Php – random unique pair numbers from two range

algorithmsPHPrandom

I want to write a function that return random unique pair numbers every time call it from a range until resetting it.
Something like this:

function randomUniquePairs($ranges, $reset = false){
   if ($reset === false){
      // some code for reseting
   }
   /*
     some code for creating random unique pair numbers
   */
   return $result;  
} 

randomUniquePairs(range(1,10), range(1,20));
/*
  this function returns for example:
   array(2,9)
*/
randomUniquePairs(range(1,10), range(1,20));
/*
  this function returns for example:
   array(5,19)
*/

randomUniquePairs(range(1,10), range(1,20));
/*
  this function returns for example:
   array(5,9)
*/
 //this function returns random unique pairs until we pass reset paramer true

I tried two approaches:

Approach 1
My first attempt was to make an array of all of possible pairs then select from them randomly, but it is very inefficient, because if ranges are so wide, it consumes a lot of memory.
the code:

  class a {
    private $asqar;

    function __construct() ($range) {

        // cycle for ranges
        foreach ($range[0] as  $v1) {
            foreach ($range[1] as $v2) {
                $asqar[] =  array(
                    $v1,
                    $v2,
                );
            }
        }
    }

    function randomUniquePairs($reset = false){

        if ($reset === true){
           $this->asgar = array();
        }

        $rndKey = array_rand($this->asgar);
        $result = $this->asqar[$rndkey];
        unset($this->asqar[$rndkey]);
        return $result;
    }
}

$c = new a(range(1,10), range(1,20));
$c->randomUniquePairs();

Approach 2
My second attempt was to write a function that produce a pair from these ranges, then store it in a variable, every time that function calls after producing a pair , it checks if this pair produced before call function recursively, it continues until it produce a unique pair.
Here's the code:

class a{ 

    private $__uniqueVariables = array();

    public function randomUniquePairs($range, $reset = false) {

        if ($reset === true){
       $this->__uniqueVariables = array();
    }

    // cycle for each value
    foreach ($range as $value) {

        // shuffle
        shuffle($value);

        // selected id
        $selectedId[] = $value[0];
    }

    // check for selected variable
    if (in_array($rndUnqNum, $this->__uniqueVariables)) {

        // return for try again
        return $this->uniqueVariable($range);
    }

    // added to current unique variables
    $this->__uniqueVariables[] = $rndUnqNum;

    // return
    return $rndUnqNum;
}

}

but this second approach has an issue that sometimes throw Fatal error: Maximum function nesting level of '100' reached.

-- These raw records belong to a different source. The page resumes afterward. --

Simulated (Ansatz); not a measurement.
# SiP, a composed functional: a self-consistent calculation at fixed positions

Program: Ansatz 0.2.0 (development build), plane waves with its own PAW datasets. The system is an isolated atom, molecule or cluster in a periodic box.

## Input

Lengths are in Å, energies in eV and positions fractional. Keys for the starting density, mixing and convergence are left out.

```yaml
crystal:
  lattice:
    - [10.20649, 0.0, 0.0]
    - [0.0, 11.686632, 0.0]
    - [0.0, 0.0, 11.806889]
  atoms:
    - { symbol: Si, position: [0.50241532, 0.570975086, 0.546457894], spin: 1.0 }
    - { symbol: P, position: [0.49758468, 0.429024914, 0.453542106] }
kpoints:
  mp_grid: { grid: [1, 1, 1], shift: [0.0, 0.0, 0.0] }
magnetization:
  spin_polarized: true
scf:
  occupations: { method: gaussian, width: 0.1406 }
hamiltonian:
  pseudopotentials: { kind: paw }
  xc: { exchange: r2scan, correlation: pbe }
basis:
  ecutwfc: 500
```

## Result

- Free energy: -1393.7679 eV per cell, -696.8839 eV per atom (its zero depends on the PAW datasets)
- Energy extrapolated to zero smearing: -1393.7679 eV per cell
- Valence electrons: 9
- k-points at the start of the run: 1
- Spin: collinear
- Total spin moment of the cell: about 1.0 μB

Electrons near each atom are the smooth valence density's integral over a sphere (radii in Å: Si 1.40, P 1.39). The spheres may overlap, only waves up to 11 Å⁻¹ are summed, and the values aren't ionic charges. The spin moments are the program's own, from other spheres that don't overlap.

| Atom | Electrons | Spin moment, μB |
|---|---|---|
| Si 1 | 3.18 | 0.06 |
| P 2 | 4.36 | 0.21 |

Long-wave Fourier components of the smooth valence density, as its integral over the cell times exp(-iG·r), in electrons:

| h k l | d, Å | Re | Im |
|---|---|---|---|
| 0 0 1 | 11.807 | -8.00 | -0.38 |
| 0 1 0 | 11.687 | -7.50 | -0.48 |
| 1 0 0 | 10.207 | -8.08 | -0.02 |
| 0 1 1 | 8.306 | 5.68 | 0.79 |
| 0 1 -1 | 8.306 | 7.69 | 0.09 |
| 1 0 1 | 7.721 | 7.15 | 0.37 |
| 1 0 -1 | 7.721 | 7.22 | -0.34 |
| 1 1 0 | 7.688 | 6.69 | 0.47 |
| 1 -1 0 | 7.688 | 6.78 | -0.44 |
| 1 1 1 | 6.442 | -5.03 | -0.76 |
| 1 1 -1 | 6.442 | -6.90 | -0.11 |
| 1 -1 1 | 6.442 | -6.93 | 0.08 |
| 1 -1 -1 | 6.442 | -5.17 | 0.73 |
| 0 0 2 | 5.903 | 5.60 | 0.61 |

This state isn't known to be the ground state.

I'm looking for a better approach to my algorithm.

Best Answer

Something you need to determine is how 'fair' you want this to be and the performance as the unused space becomes exhausted.

In essence, you want a random box from a N dimensional array. Its not the box itself that is important, but the location of the box that is important.

Under the covers, a 10x20 array is often represented as a 1x200 array with some math behind it to access the right spot. If you were to access [5][13], you are actually accessing location [5*20 + 13]. You can use the same approach to go from a number back to the position. Location 113 goes to the integer devision by 20 and remainder giving 5 r13.

So now, you don't need to actually store 200 pairs (though that isn't a lot), you just need a bitfield of 200 bits long. Generate a random number within the proper range and mark it as used in the bitfield.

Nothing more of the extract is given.